When CC Sabathia signed his first contract with the Yankees in December of 2008, I made the argument to some friends that the opt-out clause that had been negotiated into the deal was actually a feature for New York. The story went that Sabathia, born and raised in a small town in California’s bay area, was unsure how he and his family would adapt to living in the big city. While I don’t doubt the sincerity of those concerns, the prospect of the big lefty hitting free agency again at age 31, a time when he was still likely to be churning out near-peak performances that he could parlay into another mega-contract, was surely the driving factor in the push for such an option.
Yankee fans were particularly sore over the decision to include the clause in Sabathia’s contract after having just dealt with the Alex Rodriguez fiasco one year prior. Rodriguez, coming off arguably the best offensive season of his career in 2007, opted out of the 10-year, $252 million dollar contract he signed with the Rangers prior to 2001. After a soap opera that saw the Yankees initially refuse to negotiate and then Rodriguez virtually beg them back to the table, the Yankees bafflingly bid against themselves and inked A-Rod to a new 10-year deal, this time worth $275 million. Sabathia’s deal, announced almost a year to the day that Rodriguez’s contract was finalized, was officially a seven-year contract for $161 million, with the opt-out coming after the third year. Sabathia was 28 at the time he signed the deal.

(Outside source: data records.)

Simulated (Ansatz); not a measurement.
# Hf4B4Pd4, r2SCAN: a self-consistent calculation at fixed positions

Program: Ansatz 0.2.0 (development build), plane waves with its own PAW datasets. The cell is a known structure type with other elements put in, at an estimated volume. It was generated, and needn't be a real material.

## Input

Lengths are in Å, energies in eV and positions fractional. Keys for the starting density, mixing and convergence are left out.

Conventional wisdom says that offering a player an opt-out clause is pretty much always a bad idea. The logic behind this is sound. The clause essentially grants the player the ability to make the absolute best of his situation, leaving the team at his mercy. If Sabathia performed well in the first three years of his deal and believed he could do better than his remaining contract on the open market, he could opt out and score himself an extra pay-day. If he underperformed, got injured or otherwise thought he could not do better than his present contract, he would decline the option and stay put. In either scenario, Sabathia was the one who held all the power. It’s hard to view this as anything but a negative from the team perspective, as they have no say in the matter.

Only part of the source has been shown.